Those people passed away without seeing any change. Would you imagine; if some of them could come back; if time could ebb back; and if they could witness the scene of this House, where you have assembled with sovereignty and will full confidence of the nation, what would have been their feelings. This occasion is of great importance to us today.

Before making the best of this opportune time we ought to think as to what the past events and history demand and to day too, what this occasion demands of us. The first thing towards which I wish to draw you attention is that a Constituent Assembly is a creation of the new age, and the best instrument

invented by the new age of progress for ascertaining the collective will and ambition of the people. But in reality the framing of a new Constitution at the time of a newly won freedom is not a new thing, and so the Constituent Assembly must have existed alongside with the changes of Governments. With the change of the old regimes, the founders of new regimes must have pondered over the shape of the new edifice to be raised over the ruins of the old structure. May be that all such bodies were not given the name of a Constituent Assembly, and the number of gatherings, which regularly met under this name hardly exceeded a dozen. But there is no gain saying of the fact that every new party which came into power must have tried to hammer out a Constitution for shaping their future according to their heart’s desire, though not in accordance with the present standards. In this manner at the termination of each old regime and beginning of the new, the presence of Constituent Assembly has been an essential concomitant of revolution.

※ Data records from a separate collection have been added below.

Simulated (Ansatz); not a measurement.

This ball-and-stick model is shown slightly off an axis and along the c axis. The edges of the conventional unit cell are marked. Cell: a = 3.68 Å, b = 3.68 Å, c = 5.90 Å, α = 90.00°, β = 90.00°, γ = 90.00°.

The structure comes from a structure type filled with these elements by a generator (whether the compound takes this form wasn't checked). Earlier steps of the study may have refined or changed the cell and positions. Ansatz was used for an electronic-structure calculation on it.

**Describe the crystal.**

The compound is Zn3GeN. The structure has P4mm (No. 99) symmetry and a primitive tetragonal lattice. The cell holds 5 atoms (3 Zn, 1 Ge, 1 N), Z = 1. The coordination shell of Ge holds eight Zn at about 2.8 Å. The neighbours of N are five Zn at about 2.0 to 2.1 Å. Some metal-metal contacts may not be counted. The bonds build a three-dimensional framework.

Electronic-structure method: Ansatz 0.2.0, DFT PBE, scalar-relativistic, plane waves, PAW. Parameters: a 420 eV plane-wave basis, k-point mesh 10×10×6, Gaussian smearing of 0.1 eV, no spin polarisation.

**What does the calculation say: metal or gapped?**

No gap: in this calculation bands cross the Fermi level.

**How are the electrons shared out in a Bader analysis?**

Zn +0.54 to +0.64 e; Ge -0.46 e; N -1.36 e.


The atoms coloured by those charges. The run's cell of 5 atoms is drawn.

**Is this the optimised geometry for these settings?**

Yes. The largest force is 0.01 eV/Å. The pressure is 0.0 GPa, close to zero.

Today we have assembled here to fulfill this need. To frame a new Constitution in a Constituent Assembly is an important as to rebuild a house after dismantling an old one. Here the weather considerations are also to be borne in mind especially when the time for snowfall is approaching. If a person dismantles his house on the eve of a snowy season with the view that it is too weak to resist the near future it becomes all the more essential to rebuild it.

The problem of Kashmir resembles a house dismantled in a snowy season.  For the last four years one part of Kashmir is in the hands of the enemy. At the time of enemy attack the dilapidated structure of the old order could not withstand the torrent and tumbled down depriving the country of any befitting

constitution. For the last four years we have been managing things by collecting remnants of house of old order and building a few tiny huts thereof as refugees.

But if at all, a mild breeze blew the roof fell down, then the door and then the walls with the result that we could not do what we wanted as there was no scope in that constitution. The dilapidated condition of this house of constitution created obstacles for us at very step. After four years we felt the need to throw aside the rubbish and set up a new system. To finalize this new system we have assembled here.

Let me remind you of the sentence of Sher-i-Kashmir which he repeated, at Lake Success, Delhi and in different meetings in Kashmir which runs as : “No power on earth can decide the fate of Kashmir and its future: neither the U.N.O. nor Security Council, nor the Government of India or Pakistan can impose any decision. It is the right of the people of Kashmir to decide and they alone can do it”.

In the light of this saying of Quaid-i-Azam, I want to impress on you the fact that we have assembled here to decide the fate of Kashmir, no matter whether or not the world recognize our Constituent Assembly. It is said that our decision regarding Kashmir would be an obstacle in the path of that plebiscite which the U.N.O. contemplates. But the world has seen that the U.N.O. could not decide anything during these four years. This type of attitude has made it more complicated. It seems clear that just as the efforts to decide Kashmir issue have failed at New York or Lake Success Conferences; it will meet the same fate at Paris also. I find no immediate prospect of a free and impartial plebiscite in Kashmir as our opponent, Pakistan, is not willing to accept those essential conditions that we have put forth so often.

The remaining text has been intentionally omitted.